Laura Veirs

The leanness of singer/songwriter Laura Veirs' new album, July Flame, was born of considerations both practical and artistic.

On the logistical side, her band "fell apart" since she moved to Portland, Oregon, she said in a phone interview this week. So one goal with this set of songs was "getting back to the root of just a guitar and a voice and seeing what I could do with that again."

Her last album -- 2007's Saltbreakers -- was "really heavily dependent on everybody else being there for the songs to work," she said. Crafting tunes that could be performed in a solo setting meant she could tour the album on the cheap, and with a band if she had the money. (When she plays her Daytrotter.com show on Monday at Huckleberry's in Rock Island, she'll be bringing her band.)

But on an artistic level, "I really like sparse music that still hits you in the gut and does a lot with a little."

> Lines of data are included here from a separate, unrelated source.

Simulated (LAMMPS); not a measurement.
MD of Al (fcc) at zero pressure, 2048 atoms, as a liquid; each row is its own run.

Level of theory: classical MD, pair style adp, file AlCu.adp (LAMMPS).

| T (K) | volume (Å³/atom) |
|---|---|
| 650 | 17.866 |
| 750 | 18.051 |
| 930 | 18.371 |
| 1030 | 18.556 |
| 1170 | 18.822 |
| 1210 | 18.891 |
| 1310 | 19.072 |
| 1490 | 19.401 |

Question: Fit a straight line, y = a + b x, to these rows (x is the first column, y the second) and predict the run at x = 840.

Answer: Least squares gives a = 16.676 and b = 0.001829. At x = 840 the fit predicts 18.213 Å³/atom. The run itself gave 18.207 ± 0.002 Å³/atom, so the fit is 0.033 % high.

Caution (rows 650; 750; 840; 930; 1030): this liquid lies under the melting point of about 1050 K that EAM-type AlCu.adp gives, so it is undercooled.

July Flame certainly has that type of impact. It debuted last month at the top of Billboard's folk and Heatseekers charts, and it has received typically favorable reviews. "July Flame is a feel-good record of the oddest sort, a melancholy meditation on happiness and its delicate transience," Paste said of Veirs' seventh studio album. It added that the recording is "carefully composed, ever-deepening, glinting, and glowing in new ways each time it's played; there's an inkling of something greater coming just around the bend, but for now it's Veirs' finest work."

The austere quality of July Flame in no way precludes aural detail; the careful arrangements and textures are rich and expressive. The crows heard (barely) on "Sleeper in the Valley" lend the song a perfect autumn chill. The piano of "Little Deschutes" starts reserved and sad but is drawn out a bit by winsome vocals and keyboards and a confident electric guitar. Whale-call strings give "Wide-Eyed, Legless" an otherworldly feel.

There's a greater weight given to every element of each song, and Veirs said that's a function of a new approach to songwriting. Her band-oriented records grew from "being really tight with that band," she said, but that sometimes resulted in player-oriented writing, "not thinking in terms of a song as much as 'What can we do with these instruments that we have at our disposal, and these great players?'"

With an eye toward solo performance, she said, she wrote more songs than usual for July Flame, and put extra effort into them. She's always paid particular attention to her finger-picked guitar, but she knew it had a greater responsibility this time around. "Most of the songs on this record hold a lot of interest in the guitar parts," she said, "and so it was extra work for me to make that happen. ... Before, I was not thinking in terms of 'How can you hold this up on your own for the course of three minutes?'"

After three albums released by Nonesuch, Veirs chose to release July Flame on her own label. She said she was initially annoyed that labels weren't excited about July Flame when she was shopping it around. "There wasn't this overwhelming enthusiasm from anybody," she said. "I felt a little bit disappointed. I think this is a good record. A couple good labels said, 'This is great but we won't know how to sell it.' This album's outsold the last one already in one month. It's a sale-able product. People like it. ... I could sense from the reactions of friends and family that this was a record that was going to appeal to people."

But self-releasing the album has been freeing. "I don't feel beholden to anyone," she said. "It's not like, 'Oh God, I've got to impress the label people so that they'll keep me on.' You have to do a good show because you actually like playing music and this is why these people came to see you. ... In that sense I'm more relaxed as well."

That has lined up with pregnancy -- her child is due in mid-April -- and the perspective it has lent to her music. The stage fright that's plagued her, she said, is gone. Being pregnant "allows me to care less in a good way ... . I'm not as nervous. I know that there are other things in my life than music."

Laura Veirs will perform a Daytrotter.com show on Monday, March 1, at Huckleberry's (223 18th Street, Rock Island). The all-ages show also features Cataldo and begins at 7 p.m. Tickets are $8 in advance and $10 at the door. To reserve tickets, e-mail teamdaytrotter@gmail.com.

For more information on Laura Veirs, visit LauraVeirs.com.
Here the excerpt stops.